Crust sale set to raise debt dough
Atrophied franchising giant Retail Food Group has confirmed it is considering selling assets to pay down debt, but says the $100 million price tag media slapped on its Crust Pizza empire is too high.
A newspaper reported yesterday that PAG Asia Capital was believed to be in pole position to buy Crust Pizza from Retail Food Group at auction.
The sales come as the company faces an October 31 deadline for repayment or restructuring of its estimated $250 millionplus in bank debt after breaching banking covenants last year.
After a horror run over the past two years, shares in Retail Food spiked more than 20 per cent before the company announced a temporary trading halt to address the speculation.
The Gloria Jean’s Coffees and Donut King operator confirmed to the market that it was investigating possible sales to reduce debt.
But it said no binding agreement had been reached for any of its assets.
Retail Food said the $100 million sale price for Crust Pizza estimated in the report was above its own expectations.
The shares returned to trade consistently higher to finish 15 per cent stronger at 34¢, a 4.5¢ rise for the day.
Yet the stock lost about 95 per cent of its value over the past two years after shocking investors with losses and troubles with its franchise network.
In August Retail Food Group expanded its store closure program after it slumped to a $306.7 million full-year loss, the latest in a string of financial stumbles following accusations it was treating franchisees badly.
The company revealed plans to close 250 domestic stores — up from the previously announced 200 — by the end of the 2018-19 financial year as it tries to gets its finances in order.
Its annual accounts showed $265 million was repayable within 12 months despite it earlier having negotiated loan repayments out to early and late 2020.

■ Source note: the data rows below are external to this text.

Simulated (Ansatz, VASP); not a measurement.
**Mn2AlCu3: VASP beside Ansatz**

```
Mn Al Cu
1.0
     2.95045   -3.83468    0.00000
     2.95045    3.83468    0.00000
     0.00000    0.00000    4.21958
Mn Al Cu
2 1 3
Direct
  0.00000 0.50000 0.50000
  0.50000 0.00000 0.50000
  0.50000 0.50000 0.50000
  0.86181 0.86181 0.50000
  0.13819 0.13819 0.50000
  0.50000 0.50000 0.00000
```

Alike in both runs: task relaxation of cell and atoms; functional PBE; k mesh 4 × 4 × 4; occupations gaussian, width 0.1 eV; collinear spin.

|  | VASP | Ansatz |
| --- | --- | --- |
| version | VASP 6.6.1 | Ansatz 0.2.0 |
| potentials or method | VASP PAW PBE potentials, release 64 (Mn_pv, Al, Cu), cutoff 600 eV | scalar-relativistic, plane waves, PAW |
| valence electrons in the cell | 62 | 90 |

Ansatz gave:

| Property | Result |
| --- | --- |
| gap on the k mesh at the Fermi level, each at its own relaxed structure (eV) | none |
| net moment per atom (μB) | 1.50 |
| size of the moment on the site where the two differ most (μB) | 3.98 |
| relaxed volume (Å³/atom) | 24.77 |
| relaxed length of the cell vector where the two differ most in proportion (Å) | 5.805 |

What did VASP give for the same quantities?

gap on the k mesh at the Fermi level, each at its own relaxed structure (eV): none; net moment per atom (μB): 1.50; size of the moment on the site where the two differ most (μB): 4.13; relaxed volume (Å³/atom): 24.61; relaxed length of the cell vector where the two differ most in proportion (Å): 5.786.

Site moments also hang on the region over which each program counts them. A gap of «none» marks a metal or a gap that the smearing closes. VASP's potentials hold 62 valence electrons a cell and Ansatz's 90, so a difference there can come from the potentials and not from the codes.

Notes to the accounts revealed Retail Food had breached debt covenants in June 2018, and that its debt covenants were restructured after receiving a waiver for the breaches of old covenants.
This allowed it to have higher net debt compared with earnings, but put the major loan repayment back from the 2020 dates to October 31 this year and demanded a higher cut of asset sales for debts.
“These revised banking arrangements will also come at an increased cost to the group, which has been factored into future cash flows,” the company warned shareholders.